Program 09
Wednesday
Nov 4, 2009
Program 9 in the 10 part radio series “Grow it, Cook it, Eat it” presented by Michael Lemass is being broadcast today at 4.30pm, Wednesday 4th of November from the top of the Dundrum Shopping centre in Dublin South FM 93.9 studios!
This program features a mushroom hunt day out in Avondale House, Co Wicklow which was Charles Stewart Parnell’s home. The grounds have a huge variety of trees and therefore loads of mushrooms.
Out of all the photos and mushrooms I saw on the hunt this one is my favorite. I found and picked one of these and even Bill got quite excited by the find! I just love the colour of them and when you cut into the flesh it reacts to the oxygen in the air which turns the yellow flesh to blue reminding me of mackerel skin for some reason. This colour scheme darkens further when cooked on the pan.

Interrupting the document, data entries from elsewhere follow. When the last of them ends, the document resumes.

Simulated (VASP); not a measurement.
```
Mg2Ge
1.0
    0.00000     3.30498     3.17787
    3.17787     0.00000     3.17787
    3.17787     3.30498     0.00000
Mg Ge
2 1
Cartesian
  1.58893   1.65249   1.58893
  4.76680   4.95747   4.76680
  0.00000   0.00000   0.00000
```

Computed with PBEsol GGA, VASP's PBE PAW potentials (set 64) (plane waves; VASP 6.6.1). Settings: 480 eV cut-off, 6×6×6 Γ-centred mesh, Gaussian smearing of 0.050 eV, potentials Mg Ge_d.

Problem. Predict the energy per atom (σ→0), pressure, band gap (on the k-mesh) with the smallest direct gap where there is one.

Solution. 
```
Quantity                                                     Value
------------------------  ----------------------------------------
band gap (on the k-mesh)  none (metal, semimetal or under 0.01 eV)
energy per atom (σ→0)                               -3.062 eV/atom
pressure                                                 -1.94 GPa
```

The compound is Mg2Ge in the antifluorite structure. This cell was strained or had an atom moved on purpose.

A magical mushroom with personality, not the psycho-active stuff!!

The program begins with Bill O’Dea (www.mushroomstuff.com) giving a slide show and telling the group of about 40 adults and children all about mushrooms.
We then go out for two and a half hours with baskets to hunt for any mushrooms we can find, edible or poisonous, and bring them back to base for identification after lunch.
Various edible mushrooms which were purchased are then fried up on pans as well as a few wild mushrooms which the experts are positive are safe and tasty.
Everyone gets to try some of the different varieties while speculating about some of the mushrooms that are in the baskets.
After lunch in Avondale House its back down to the hall where mushroom experts Howard Fox and Maria Cullen reveal all….
If you would like to go on a mushroom hunt or find out where to start building your knowledge about mushrooms then please check out Bill’s website www.mushroomstuff.com
You can now download Program 9 of the 10 part series here:
“Grow it, Cook it, Eat it” Program 9 The mushroom hunt
Please leave a comment once you have listened to it, let us know what you think of the show or share any food related thoughts with us.
Let us know if you fancy becoming a berserker or getting pissed?
You will know what this means when you have listened to the show which explains where the terms “berserker” and “getting pissed” originate from!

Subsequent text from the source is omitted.